There’s a lot of talk of ‘Manchesterism’ at the moment and whether the rest of the country can benefit from it if Andy Burnham gets to become Prime Minister. But there is another side to this branch of economics and it has more to do with the spirit of the city.
Rory Mullarkey explores what it means to be a Mancunian past and present in his panoramic survey of who we are, our roots and the 1996 IRA bomb which became the turning point for Manchester to reinvent itself.

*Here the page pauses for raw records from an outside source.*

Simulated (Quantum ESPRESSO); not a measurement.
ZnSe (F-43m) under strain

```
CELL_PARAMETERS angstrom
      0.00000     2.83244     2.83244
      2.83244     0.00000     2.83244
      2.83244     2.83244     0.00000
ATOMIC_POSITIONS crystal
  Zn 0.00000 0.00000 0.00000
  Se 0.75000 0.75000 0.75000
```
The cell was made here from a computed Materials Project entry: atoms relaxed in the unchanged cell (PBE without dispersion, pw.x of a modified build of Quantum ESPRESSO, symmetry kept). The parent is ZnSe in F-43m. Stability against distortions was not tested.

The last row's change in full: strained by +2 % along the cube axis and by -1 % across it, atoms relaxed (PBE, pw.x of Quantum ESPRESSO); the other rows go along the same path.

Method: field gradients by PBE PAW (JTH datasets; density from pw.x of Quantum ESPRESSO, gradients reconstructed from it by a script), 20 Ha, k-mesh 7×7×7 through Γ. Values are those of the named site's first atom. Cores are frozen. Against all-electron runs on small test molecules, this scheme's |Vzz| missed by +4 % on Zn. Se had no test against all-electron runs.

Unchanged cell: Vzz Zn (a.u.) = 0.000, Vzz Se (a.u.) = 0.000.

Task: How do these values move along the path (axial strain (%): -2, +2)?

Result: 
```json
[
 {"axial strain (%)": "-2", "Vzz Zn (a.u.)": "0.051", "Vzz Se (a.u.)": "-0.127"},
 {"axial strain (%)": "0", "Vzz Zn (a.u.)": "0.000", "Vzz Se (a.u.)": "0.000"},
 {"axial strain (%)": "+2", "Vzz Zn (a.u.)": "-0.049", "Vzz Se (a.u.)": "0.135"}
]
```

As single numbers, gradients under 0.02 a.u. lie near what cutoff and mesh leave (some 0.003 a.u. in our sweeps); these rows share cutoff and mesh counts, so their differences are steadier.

The play opens in Angel Meadow on St Michael’s Flags in the 19th century, with Irishwoman Annie Donovan swearing to revenge death on the person who killed her pig – also called Annie. Played by Elaine Cassidy with bulldozer energy, Annie strides across filth-ridden Angel Meadow and its salubrious characters without so much as a look-back. Everyone in the city is caught up in the grimy swirl of the industrial revolution, none more so than the Irish immigrant population filling up Manchester’s underclass.
Mullarkey then swiftly transposes us to 1996 and a sweltering hot day in June. Market Street is awash with the usual baggage of shoppers and characters flit on and off the stage, some in less than a few seconds. Some roller skate, some push prams, some stroll uncertainly after one too many. But they all make up the fabric of this indomitable city.

We are given vignettes of city centre life on that fateful Saturday: a husband and wife shop for clothes; a young boy undergoes a viola exam at Chethams; people queue to make phone calls from a BT box (remember them?); bored teenagers hang around looking moody.
This tableau of life is narrated by Jenny (Katherine Pearce) as the mood suddenly turns darker: a police cordon is put in place, Corporation Street is inaccessible, no one knows what’s going on as the heat only intensifies. Until, that is, an earth-shattering boom rings out and clouds of dust rain down on everyone. In one unforgettable moment a pregnant woman is lifted 10 feet in the air after taking the full force of the bomb blast. It is a moment of shock and silence in the theatre.
The production is funny and fast-paced. A runner down the centre of the stage ingeniously allows for dining tables and cars to be propelled across it, and at one stage a woman traverses the stage in nothing more than a swimsuit. A huge community cast adds to the authenticity of the production.
The play ends on a sombre note, with Cassidy and Pearce inhabiting two characters who chance upon in each other in Angel Meadow Park in the present day. Anti-Irish sentiment and the conversion of the city from the site of industrial warehouses to plush residential warehouse lettings gradually give way to a moving meditation on the tragedy of loss – and survival.
The production brilliantly captures the madcap spirit of Manchester and its refusal to kowtow to bombs, bigotry or bombast.